Recent Decisions Increase Canada’s Appeal as a Patent Filing Jurisdiction
July 11, 2017
In recent weeks Canadian courts have been busy issuing patent-related decisions and patent filers should take notice of some interesting developments which may enhance the appeal of Canada as a filing jurisdiction.
Two decisions which were released to the public in the last two weeks make it more difficult to invalidate a Canadian patent and also highlight the potential for very large awards for patent infringement due to the availability of an “account of profits” as a remedy for patent infringement.
In late June, the Supreme Court of Canada issued a decision in AstraZeneca Canada Inc. v. Apotex Inc. 2017 SCC 36 which abandoned the “promise doctrine,” which has been used in recent years to invalidate patents in Canada. Under the promise doctrine, patents which promised more than they could provide were deemed invalid for lack of utility. The Supreme Court of Canada found that the promise doctrine is excessively onerous and that it runs counter to the scheme of the Patent Act. In rejecting the promise doctrine, the Supreme Court recognized that there is a potential for unfair consequences if the Patent Act were to be interpreted to require all uses disclosed in a patent specification to be met for a patent’s validity to be upheld. For example, under the promise doctrine, a patent that describes an otherwise useful invention could be deprived of patent protection because not every promised use was sufficiently demonstrated or soundly predicted by the filing date. The Supreme Court recognized that invalidating otherwise useful inventions under the promise doctrine would be unfair.

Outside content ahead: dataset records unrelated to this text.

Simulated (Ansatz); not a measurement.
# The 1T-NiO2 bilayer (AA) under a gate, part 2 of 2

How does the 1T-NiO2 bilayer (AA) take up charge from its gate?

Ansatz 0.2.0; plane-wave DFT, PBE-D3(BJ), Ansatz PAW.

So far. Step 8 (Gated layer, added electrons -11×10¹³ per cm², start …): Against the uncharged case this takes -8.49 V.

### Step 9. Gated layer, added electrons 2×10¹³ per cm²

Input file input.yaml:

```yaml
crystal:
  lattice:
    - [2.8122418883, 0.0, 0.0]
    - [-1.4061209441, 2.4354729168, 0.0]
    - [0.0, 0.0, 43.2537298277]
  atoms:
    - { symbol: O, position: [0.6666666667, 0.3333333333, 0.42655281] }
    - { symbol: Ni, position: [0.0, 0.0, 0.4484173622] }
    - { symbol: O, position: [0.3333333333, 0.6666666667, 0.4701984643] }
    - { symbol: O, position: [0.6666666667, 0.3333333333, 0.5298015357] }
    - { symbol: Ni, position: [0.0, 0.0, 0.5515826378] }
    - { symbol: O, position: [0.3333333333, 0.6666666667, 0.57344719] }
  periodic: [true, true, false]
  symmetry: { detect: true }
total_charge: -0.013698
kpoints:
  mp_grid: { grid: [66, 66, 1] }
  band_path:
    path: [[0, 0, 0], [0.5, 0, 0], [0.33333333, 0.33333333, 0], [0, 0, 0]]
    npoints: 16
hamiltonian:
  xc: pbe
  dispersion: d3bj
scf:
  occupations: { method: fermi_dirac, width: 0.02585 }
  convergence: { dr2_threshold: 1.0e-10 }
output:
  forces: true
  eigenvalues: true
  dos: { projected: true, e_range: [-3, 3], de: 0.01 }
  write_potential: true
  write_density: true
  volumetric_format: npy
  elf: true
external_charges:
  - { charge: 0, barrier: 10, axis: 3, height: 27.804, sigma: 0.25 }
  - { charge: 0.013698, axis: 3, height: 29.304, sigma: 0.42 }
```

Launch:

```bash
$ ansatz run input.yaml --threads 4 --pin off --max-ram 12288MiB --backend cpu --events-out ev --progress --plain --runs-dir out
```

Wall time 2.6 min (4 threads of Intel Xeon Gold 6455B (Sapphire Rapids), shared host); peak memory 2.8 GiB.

Most Canadian patent practitioners would likely agree that the abolishment of the promise doctrine is a welcome development that strengthens the presumption of validity for Canadian patents.
Shortly after the Supreme Court’s decision, another pro-patentee decision was released by the Federal Court in Dow Chemical Company v. Nova Chemicals Corporation, 2017 FC 637 (“Dow”). In Dow, the Federal Court awarded approximately $645 million to Dow Chemical Company for NOVA Chemicals Corporation’s infringement of Dow’s patent. This judgment is significant since it is the largest reported award for patent infringement by a Canadian court. The size of this award is significantly greater than the top awards for patent infringement in many jurisdictions around the world and is large even compared to typical awards in the United States. Indeed, despite the disparity in size between the Canada and United States markets, it appears that this award would rank among the top 20 awards for patent infringement in North America.
The large award in Dow resulted from an election by the patentee of an “accounting of profits.” In Canada, a patentee that is successful in a patent infringement proceeding can elect either damages or an accounting of the infringer’s profits. That is, the successful patentee can decide to either be made whole for the damage that they suffered due to the infringement, or they can instead elect to disgorge the infringer of all profits made from the infringement. In an earlier decision this year, the Federal Court found that the accounting of profits could also capture “springboard profits” realized by an infringer after the expiry of the patent (See Dow Chemical Company v. Nova Chemicals Corporation, 2017 FC 350). Springboard profits are profits realized after the expiry of a patent but that are attributable to the infringement. That is, springboard profits recognize that the infringer has already captured a portion of the market when the patent expires due to their infringement.
In the United States, the option of an accounting of profits was dropped as a remedy for patent infringement of a utility patent in 1946. However, the option remains for a U.S. design patent. This provision was highlighted in the long-running dispute between Apple and Samsung where a federal jury awarded Apple $399 million for infringement of a design patent and many have already recognized the value of having the option to elect an accounting of profits. In some circumstances, an accounting of an infringer’s profits can lead to an award which far exceeds the award that would be available if damages were the only remedy.
For those not already filing in Canada, the availability of an accounting of profits for infringement of utility patents and the strengthened presumption of validity in Canada should make global patent filers seriously consider adding Canada to their list of filing jurisdictions.